SEC peeks under private equity rug, finds ‘remarkable’ corruption
U.S. private equity firms, which today control a record $3.5 trillion in assets, fought ferociously against a Dodd-Frank reform provision requiring that they register with and submit to examinations by the Securities and Exchange Commission.
Now we know why.
In a report on the SEC’s findings after a preliminary round of examinations, agency official Andrew J. Bowden described what he called a “remarkable” level of lawbreaking and cheating among the 150 private equity advisory firms inspected so far. Bowden delivered his report directly to the lions in their den, speaking at a May 6 private equity conference.
“A private equity adviser is faced with temptations and conflicts with which most other advisers do not contend,” Bowden stated. “We have seen that these temptations and conflicts are real and significant.”
The most striking statistic: Half of all examinations uncovered “what we believe are violations of law or material weaknesses in controls.”
It deserves wider exposure. As Smith writes, “In the years that I’ve been reading speeches from regulators, I’ve never seen anything remotely like Bowden’s talk.”
You might be tempted to think that this is all about canny financial operators ripping off rich individuals who should be able to look out for themselves. Think again. Among the big clients of private equity advisors are institutional investors such as pension funds, who are staking your money.
For example, California’s own CalPERS, the nation’s largest public pension fund, had more than $42 billion of exposure to private equity investments as of mid-2013. How have these investments done? Some have done OK, some not so OK. The big problem, as CalPERS acknowledges, is that “there are no generally accepted standards, practices, or policies for reporting private equity valuations.” In other words, no one can be quite sure what they’re worth.

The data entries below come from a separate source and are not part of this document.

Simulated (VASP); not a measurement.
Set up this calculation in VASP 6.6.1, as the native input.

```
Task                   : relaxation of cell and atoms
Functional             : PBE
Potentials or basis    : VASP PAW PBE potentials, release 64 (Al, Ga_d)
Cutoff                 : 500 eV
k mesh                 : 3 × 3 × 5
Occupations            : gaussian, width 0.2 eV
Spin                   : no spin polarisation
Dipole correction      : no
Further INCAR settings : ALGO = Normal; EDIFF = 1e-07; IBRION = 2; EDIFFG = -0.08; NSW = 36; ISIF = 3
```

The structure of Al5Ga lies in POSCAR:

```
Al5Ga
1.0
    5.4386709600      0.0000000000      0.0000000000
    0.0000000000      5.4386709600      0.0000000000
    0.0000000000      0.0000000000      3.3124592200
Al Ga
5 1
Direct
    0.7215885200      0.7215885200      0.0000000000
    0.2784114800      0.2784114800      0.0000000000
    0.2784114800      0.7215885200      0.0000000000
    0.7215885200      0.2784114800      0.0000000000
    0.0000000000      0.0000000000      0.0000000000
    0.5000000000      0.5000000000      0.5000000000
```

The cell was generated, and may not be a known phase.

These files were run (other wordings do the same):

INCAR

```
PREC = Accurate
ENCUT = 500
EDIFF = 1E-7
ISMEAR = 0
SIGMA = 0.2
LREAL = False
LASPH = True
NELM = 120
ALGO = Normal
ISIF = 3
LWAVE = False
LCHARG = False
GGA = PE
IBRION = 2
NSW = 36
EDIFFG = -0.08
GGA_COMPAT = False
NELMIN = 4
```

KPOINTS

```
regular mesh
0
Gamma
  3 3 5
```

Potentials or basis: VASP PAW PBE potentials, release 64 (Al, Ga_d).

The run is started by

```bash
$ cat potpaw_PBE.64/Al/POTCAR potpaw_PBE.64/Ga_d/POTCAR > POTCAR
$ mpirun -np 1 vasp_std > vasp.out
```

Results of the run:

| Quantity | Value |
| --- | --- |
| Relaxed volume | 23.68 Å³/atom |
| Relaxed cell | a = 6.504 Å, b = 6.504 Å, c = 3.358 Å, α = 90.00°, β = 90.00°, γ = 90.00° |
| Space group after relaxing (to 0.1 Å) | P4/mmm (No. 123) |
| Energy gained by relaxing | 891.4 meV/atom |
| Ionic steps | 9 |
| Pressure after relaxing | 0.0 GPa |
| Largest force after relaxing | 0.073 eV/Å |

Indeed, Bowden reported all sorts of suspect valuation maneuvers by private equity funds aimed at inflating their reported values. In one case, he said, an undisclosed change in valuation methodology allowed a fund to raise the internal rate of return it reported to investors in one quarter “from roughly 3.8% to more than 38%.”
Many of the advisors’ abuses involve saddling clients -- “limited partners” in private equity parlance -- or portfolio companies (these are the companies in which the private equity firms invest their clients’ money) with undisclosed or unexpected fees. The worse the private equity advisor is doing generally, the greater the incentives to squeeze their portfolio companies for revenue.
The SEC has found whole categories of “backdoor” fees that investors don’t expect -- charging for the services of “operating partners” ostensibly with special expertise, even though they’re really just employees of the private equity firm and should be paid out of its own income. Or paying related parties -- friends, families, business associates -- to “deliver services of questionable value.”
Despite this record, private equity types remain among our most arrogant and self-important plutocrats: Remember how back in 2010, Stephen Schwartzman of the giant private equity firm Blackstone compared the Obama admnistration’s efforts to raise taxes on such firms to “when Hitler invaded Poland in 1939"?
As Konczal reminds us, the private equity reform was placed in Dodd-Frank at the insistence of the AFL-CIO. It’s still being fought by House Republicans, who have introduced a bill to eviscerate the registration rule. Over at the Private Equity Growth Capital Council, the industry’s lobbying arm, they’re still fighting the last war, cautioning that “any new reporting requirements for investment firms and financial institutions should be more carefully calibrated so that burdens are proportionate to the size of the firm.”
It’s the old line about how “regulation is fine, but it should be sensible and ‘proportionate’.” The SEC’s Bowden has wisely moved to cut it off at the knees, by letting the private equity industry know that what the agency has learned about its behavior points to the need for more regulation, not less.